The hairdresser agreed, with some satisfaction, that indeed they were. For him, they were the solution to a problem that had been growing for years. This hairdresser has been running the same salon since the 1960s. Since he started out, he had found his employees at the local Job Centre, or the Employment Exchange as it used to be called back then.

The trouble was that gradually the quality of the young girls he had been recruiting, to make tea for the customers, keep things tidy, help out here and there, and perhaps, if they wanted to, start training as hairdressers, had been in terminal decline.

Finally it got to the stage where the girls were so droopy, so passive, so rude and so lazy that he no longer knew what to do. At last one of his customers spotted his predicament, and advised him that in her country able and keen young women would jump at the chance to come over here for such work. So now, at this salon, it is in Lithuania that the meeters, greeters and haircutting sweepers are recruited.

This may sound like an anecdote that straightforwardly illustrates the declining mores and manners of Young People In Britain Today. Yet the fact that the sort of girls who wanted to work in a Chelsea hairdressers' 40 years ago were more polite, more motivated, and better educated than today's crop is not actually entirely surprising.

The 1960s in so many ways, were a fabulous moment in history for employing top-quality women at rock-bottom prices. Education and career opportunities were only beginning to expand, so even the cleverest and most well-brought up of working-class girls were leaving school at 16 and looking for pin-money jobs for the time until marriage and family beckoned.

In 1980, when I left school, friends with dazzling O-grade results had left school at 16, snapped up by banks or offices despite recession.

And the stupidest and most badly brought up? Until the late Seventies even they could make a decent wage in a factory, where their lack of sink-side manner was not a problem. In comparison, now these jobs are less common and the pay is less, because even if they are still sited here, the manufacturers are competing with similar products made by cheap overseas labour.

All this was true, of course, for boys as well as girls, although perhaps to a lesser extent. People talk of how standards have declined in recent decades. But even in the Seventies, the pub outside the gates of my town's biggest employer was brazenly and officially titled the Cleekim Inn, a reference to the fact that most of the hostelry's customers were men whose friends had punched their time-clocks for them while they carried on drinking instead of doing their shift.

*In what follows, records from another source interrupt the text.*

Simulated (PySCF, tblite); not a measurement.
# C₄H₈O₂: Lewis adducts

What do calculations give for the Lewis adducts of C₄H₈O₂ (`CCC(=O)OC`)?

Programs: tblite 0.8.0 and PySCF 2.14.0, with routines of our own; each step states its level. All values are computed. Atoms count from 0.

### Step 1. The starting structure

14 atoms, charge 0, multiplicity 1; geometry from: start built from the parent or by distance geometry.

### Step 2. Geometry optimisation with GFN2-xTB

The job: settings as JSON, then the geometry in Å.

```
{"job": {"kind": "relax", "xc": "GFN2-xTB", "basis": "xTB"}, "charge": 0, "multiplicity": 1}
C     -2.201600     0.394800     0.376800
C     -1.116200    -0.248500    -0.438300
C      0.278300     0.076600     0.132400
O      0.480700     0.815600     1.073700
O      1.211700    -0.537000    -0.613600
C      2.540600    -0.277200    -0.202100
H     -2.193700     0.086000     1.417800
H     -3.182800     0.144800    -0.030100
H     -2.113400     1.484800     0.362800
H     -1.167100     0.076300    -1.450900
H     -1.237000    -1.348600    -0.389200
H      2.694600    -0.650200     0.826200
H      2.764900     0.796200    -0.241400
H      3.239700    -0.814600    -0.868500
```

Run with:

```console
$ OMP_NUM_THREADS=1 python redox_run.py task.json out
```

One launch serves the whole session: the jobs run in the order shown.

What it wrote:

It may be new to call them "Chavs", but mickey-taking layabouts who spoil things for everyone have been around for a long time. It feels like there are more of them now, but it is possible that they are simply more visible because of cultural and economic shifts, or even, unbelievably, more influential - particularly in the playground.

What can't be denied, though, in the rush to sweep all those who can pass a GCSE into higher education, and to move all possible low-paid factory work abroad, the pool of girls leaving school at 16 and fancying a few years labouring on the periphery of hairdressing, has shrunk.

Polite, affable British girls can do better for themselves than hair- sweeping, in London anyway, while judging for the "skills shortage", polite, affable boys can do better than handing the screwdriver up to the electrician, or making tea and sweeping up shavings for the carpenter. Or so the perception goes anyway. Actually, a clever, talented hair- dresser can work her own hours and name her own price, as can a bright and gifted electrician or carpenter. It is just that the tendency is not to consider this to be high-status, high-paid work.

This is perhaps why, as the debate about top-up fees raged, no one questioned that those training on modern apprenticeships should, far from getting loans, be paid £40 a week at the age of 16 as they trained for qualifications that might see them earning a mint but without need for repayment of loans.

This may also explain why modern apprenticeships are one of this Government's success stories. This year 230,000 16 to 23-year-olds signed up for on-the-job training, and next month Ivan Lewis, from the Department for Education and Skills, will announce the introduction of junior apprenticeships. Under this scheme children as young as 14 will be able to opt for two days a week at work, one day at college and two days in school.

For those who idealise childhood, this may seem like a retrograde step. After all, it was not so very long ago that the left was campaigning for the school-leaving age to be increased from 14, first to 15 and then to 16. But this, I can't help feeling, will make a good compromise, giving another option to children bored by school before they start concentrating all their energy and motivation on appearing to have no energy or motivation.

Something, after all, must be done. At present, after all, we have a school drop-out rate unrivalled in the developed world.

For some, it will be seen as a discriminatory move, pushing the less aspirational children into vocational work at far too early an age. Really though, this is nonsense, a reflection of a pernicious attitude that is part of the problem. Somehow, the idea is nowadays that you are either a graduate, or you are thick.

No wonder children become discouraged at school so early on. What they need to know is that there is a middle ground, where practical common sense, and good organisational and people-skills, are as important as intelligence, and as conductive to a good living and community respect.

Instead, people have managed to come up with the idea that plumbers, hairdressers, electricians, and all sorts of artisan workers are somehow not terribly intelligent. They believe that everyone who is clever must go to university and everyone who is not must acquire a skill.

Actually, what we need is a lot more crossover. The skills gap is real, and it can be plugged to a good extent. But it cannot be plugged completely.

The move to a service economy in Britain does not necessarily suit the division of talents we offer as a population. The fact is that as more and more people go on to higher education, others cannot be expected indefinitely to move up and into the jobs that the clever members of the working class once did.

Sometimes people are so unskilled - even socially - that they can't even be employed to sweep up hair clippings and smile nicely at customers. Junior apprenticeships are a partial solution, but the idea that they will mop up the unintelligent is wrong.